How to Catch Monster Largemouth Bass

Take a Bow This 5-pounder was pulled from a small Minnesota lake. Photo by Bill Lindner

Leave the little worms and crankbaits home, because a big postspawn largemouth wants a big postspawn meal. Large swimbaits and giant worms are the name of the game—if, that is, you’ve got the dedi­cation to throw them from sunup to sundown. Here’s your battle plan, Icy Hot not included.

Friday Evening
Prep your tackle now because the action can happen right out of the gate on Saturday morning. Since you're focusing on big bass, limiting your tackle to gear suited only for hawgs takes away the temptation to play with the little fish. You want a stout 7-foot 6-inch swimbait rod and a baitcaster loaded with 16-​pound fluoro­carbon. Make sure your drag is oiled, as it will hopefully be spinning. You also need a 7-foot worming outfit with plenty of backbone, loaded with 14-pound fluoro.
Fire up your electronics—or grab a paper chart—and figure out a few key areas to hit at first light. What you want to look for is deeper water in close proximity to the shallows where bass spawn. Creek channels that act as highways between shallow and deep water make excellent targets, as do any submerged points near the spawning grounds in 6 to 14 feet of water.

Saturday Morning
In much of the country, the postspawn coincides with the shad spawn. In the early morning, fan-cast a 6- or 8-inch clear-and-gold or pearl paddle-tail swimbait around those deep spots you marked last night. If you don't get bit in the first two hours, roam a little shallower and keep an eye out for flips and dimples from spawning shad around rocky outcrops and riprap points. When you find activity, work your swimbait around the perimeter, as this is where the big bass will lie in wait for a wayward shad.

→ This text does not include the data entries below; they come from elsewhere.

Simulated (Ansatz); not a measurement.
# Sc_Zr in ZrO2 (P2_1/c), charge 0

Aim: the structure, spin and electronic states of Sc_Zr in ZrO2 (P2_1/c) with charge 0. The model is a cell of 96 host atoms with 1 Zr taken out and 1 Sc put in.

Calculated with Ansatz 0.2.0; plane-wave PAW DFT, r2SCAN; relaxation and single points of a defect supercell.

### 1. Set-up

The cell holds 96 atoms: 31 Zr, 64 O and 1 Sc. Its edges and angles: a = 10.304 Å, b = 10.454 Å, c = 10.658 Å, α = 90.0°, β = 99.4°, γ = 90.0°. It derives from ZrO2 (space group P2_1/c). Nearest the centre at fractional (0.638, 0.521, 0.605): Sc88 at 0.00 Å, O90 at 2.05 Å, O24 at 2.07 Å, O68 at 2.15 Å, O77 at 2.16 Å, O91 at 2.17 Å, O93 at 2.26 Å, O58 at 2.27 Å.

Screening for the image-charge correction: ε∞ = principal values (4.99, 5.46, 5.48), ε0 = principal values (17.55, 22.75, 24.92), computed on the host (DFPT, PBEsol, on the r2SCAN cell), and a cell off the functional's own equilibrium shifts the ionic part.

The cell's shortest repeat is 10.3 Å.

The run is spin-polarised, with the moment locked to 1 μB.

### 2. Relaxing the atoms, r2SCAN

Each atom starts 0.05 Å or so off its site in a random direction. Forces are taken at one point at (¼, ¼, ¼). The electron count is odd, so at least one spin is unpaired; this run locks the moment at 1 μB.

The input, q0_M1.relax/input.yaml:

Open Wide An Alabama lunker comes to the boat. Photo by Brian Grossenbacher

Midday
If you haven't bested a beast by noon, pick up the worm rod, head back to the deep areas where you started, and fish slowly on the bottom with a Texas-rigged 10- to 12-inch ­ribbon-​tail worm in green pumpkin or grape. Feel for subtle differences in the bottom, such as drops, brush, grass, or lone pieces of hard structure. Be sure to alter your retrieve cadence. For example, if you slowly dragged the worm over a piece of structure on the first retrieve, recast and aggressively pop it over on the second pass. Quite often, a big bass will follow a worm for a while but only eat it when it makes an abrupt movement.

Evening
Pick up the swimbait rod and stick with it until just after dark. Focus your efforts on points. Those you can clearly see as an extension of land are good, but hidden gems only visible with your electronics are better. Cast across the points and reel quickly. Keep the bait closer to the surface as the sun sets, allowing it to create a wake. Brace yourself; if you get hit now, it's likely to be a heart-​­stopping explosion.
If you're hawgless by the time you go to bed, set your alarm for zero-dark-thirty and go rogue on Sunday. Don't stray too far from those deep areas near spawning grounds, but try throwing the big stuff around key pieces of shoreline structure where you'd normally throw a smaller spinnerbait later in the season. If you move or catch a smaller bass, back up and work the same area a little farther offshore. Your tank could be hanging on the edge of the brat pack.

Essential Lure

Photo by Cliff Gardiner & John Keller

Basstrix Paddle Tail, 6-inch: Fan-cast swimbaits that mimic shad, which spawn during the largemouth postspawn. Target deep spots near shallows.